In one of Kirkwood’s designated historic districts stands a new home with an old lineage. Constructed of stone, the home embodies the spirit of a much older structure, honoring both its surroundings and the heritage of its owners. That homage to the past is deliberate, says John Vella, who owns the home with his wife Theresa.
The site where the Vella home stands was once occupied by a century-old Craftsman-style home. “The Landmark Commission really wanted us to save that home, but it was not salvageable by any stretch,” John explains. “We committed to the city that we would build a home that would do justice to the concept of a landmark district. That was very important to us. We didn’t just want to be here, we wanted to belong here, in the community.”
Builder Monte Herring agrees. “We worked hard with the Landmark Commission to develop a plan for the home that fit the neighborhood,” says Monte, the founder and owner of Herring Design & Development. That desire to belong led the Vellas and Monte to consider designs inspired by architectural styles dating back at least 100 years. The couple also wanted a home with an aura of peace and tranquility—a reflection, perhaps, of bygone eras when time seemed to move at a slower pace.
At the same time, the Vellas wanted to build a home where they could age in place and that would serve as the gathering spot for their adult children and grandchildren. “It was the idea that this would be the last house they’d build, and they’d do it the way they wanted, put in the quality they wanted, and where the family could all join them,” Monte says.
Working with Monte, Chicago-based architect Michael Abraham and Chicago-based interior designer Kelly Scrima, a longtime acquaintance, the couple ultimately took inspiration from John’s European heritage. “I’m a first-generation American,” he explains. “My parents were born and raised on the island of Malta, where my father lived in a stone house. We chose a Southern European stone cottage as inspiration, and we did our best to design and build this house in a period-authentic way.”
One example of that is the home’s stone masonry. “Hundreds of years ago people went to the nearest quarry and just got what was available,” John notes. “Monte and I went to the nearest quarry, which is in Ste. Genevieve. We did not concern ourselves with what it was going to be because all stone is natural and natural is beautiful.”

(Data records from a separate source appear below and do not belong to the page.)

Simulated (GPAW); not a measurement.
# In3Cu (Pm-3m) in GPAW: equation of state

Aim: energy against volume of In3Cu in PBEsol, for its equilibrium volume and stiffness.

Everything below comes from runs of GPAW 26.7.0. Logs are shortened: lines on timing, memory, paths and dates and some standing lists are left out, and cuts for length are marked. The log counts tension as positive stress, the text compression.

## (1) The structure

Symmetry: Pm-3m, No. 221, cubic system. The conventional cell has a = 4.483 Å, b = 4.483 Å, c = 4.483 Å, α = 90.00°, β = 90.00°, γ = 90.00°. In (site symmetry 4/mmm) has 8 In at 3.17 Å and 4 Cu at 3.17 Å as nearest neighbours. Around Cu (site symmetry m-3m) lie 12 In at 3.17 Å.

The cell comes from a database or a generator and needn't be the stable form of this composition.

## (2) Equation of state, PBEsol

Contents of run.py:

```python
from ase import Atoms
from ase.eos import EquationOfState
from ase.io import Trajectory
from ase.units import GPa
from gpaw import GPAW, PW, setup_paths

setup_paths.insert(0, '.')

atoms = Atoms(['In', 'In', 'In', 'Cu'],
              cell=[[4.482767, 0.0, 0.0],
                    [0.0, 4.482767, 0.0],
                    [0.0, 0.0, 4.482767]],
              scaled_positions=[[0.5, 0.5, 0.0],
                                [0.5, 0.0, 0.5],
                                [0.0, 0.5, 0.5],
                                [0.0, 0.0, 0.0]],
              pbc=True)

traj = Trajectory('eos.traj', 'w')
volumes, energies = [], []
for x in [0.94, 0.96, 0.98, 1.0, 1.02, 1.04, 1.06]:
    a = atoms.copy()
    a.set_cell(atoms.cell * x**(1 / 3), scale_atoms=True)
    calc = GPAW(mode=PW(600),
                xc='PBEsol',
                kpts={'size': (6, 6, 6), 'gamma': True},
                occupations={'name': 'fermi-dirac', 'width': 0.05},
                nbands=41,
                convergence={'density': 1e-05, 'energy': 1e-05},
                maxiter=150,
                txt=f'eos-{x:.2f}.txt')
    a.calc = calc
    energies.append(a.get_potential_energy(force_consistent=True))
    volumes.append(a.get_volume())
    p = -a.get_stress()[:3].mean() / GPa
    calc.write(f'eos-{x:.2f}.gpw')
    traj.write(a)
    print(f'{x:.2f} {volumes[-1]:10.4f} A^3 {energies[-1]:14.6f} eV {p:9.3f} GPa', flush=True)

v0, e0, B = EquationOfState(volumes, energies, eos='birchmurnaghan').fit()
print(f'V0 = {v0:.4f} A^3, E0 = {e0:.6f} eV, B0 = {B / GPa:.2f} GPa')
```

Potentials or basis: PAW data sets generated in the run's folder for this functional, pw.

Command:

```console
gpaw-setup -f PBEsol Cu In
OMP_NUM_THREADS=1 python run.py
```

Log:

For the mortar “we brush it instead of striking the mortar,” says Monte, explaining that ‘striking’ the mortar results in a smooth, sleek look, the opposite of what the Vellas desired. “If you stand back and look at the mortar of our house, it looks rough, which makes it look very, very old,” says John. “That’s what we wanted.”
Coming in the front door, a visitor is struck by the free-floating curving staircase and the open flow of the formal dining area, kitchen and living room. The formal dining area is defined by what could be labeled a pergola, an ideation of architect Michael Abraham. John relates that his father’s family had a barn-like structure next to the house in Malta. “It had a flat roof with a bunch of straw up there,” John says of the building. “That’s where my father slept at night with his two brothers. To me, this is a reflection of that.”
A furniture-like entertaining island topped with Brazilian quartzite serves as a transition from the formal dining area into the kitchen workspaces. A large island near the range is topped with stainless steel and features a massive, freestanding butcher block at one end. “My father was a butcher,” John explains. “I grew up in a world of stainless steel counters and maple butcher blocks.” Along the perimeter, the bottom sills of three large windows drop below the countertop. This, too, nods to bygone eras. “Hundreds of years ago, they didn’t have built-in cabinets the way we do today,” John says. “They brought furniture in and pushed it up against the wall.”
The fireplaces in the living room and in John’s first-floor study are wood-burning. As John notes, “there were no prefab fireplaces hundreds of years ago.” Flooring throughout the main floor is 2-inch-wide white oak, a species used for centuries in building homes and making furniture. Trim boards obtained from Burkart’s Woodworks were used for baseboard in the Vella home, Monte says. “They do a lot of restoration and had some trim boards that were period correct because they work with so many old homes in the city,” he explains.
The design in John’s study pays tribute to nature in addition to his personal heritage. A metal sunburst chandelier features a butterfly motif. The artwork, duck decoys and other artifacts depicting wildlife were obtained decades ago from artists Jim Foote and Tom Shumate, both former neighbors in Michigan. John’s desktop features a slice of chestnut tree that appears to float atop a bed of Lake Michigan pebbles. It was also created by a Michigan artist.
The narrow lot necessitated the placement of the primary bedroom on the second floor. “Putting the primary upstairs and installing an elevator gave us the entire first floor for living space,” Theresa mentions. Instead of building out a third bedroom on the second floor, the couple opted to turn the space into a library/television area for just the two of them. This room also features a mini kitchen, with a coffee station, microwave, refrigerator and freezer drawers, so that if either of them is ill, they can function entirely on the second floor. “This was all part of our thought of aging in place,” she notes. In addition, the home is equipped with the latest technology including energy efficiency, audiovisual security and surveillance.
“They spent a lot of time searching for ideas and thinking about how they wanted things,” Monte adds. Those reflections of both history and heritage resulted in a quality-crafted, bespoke home that fits the community. Where it belongs.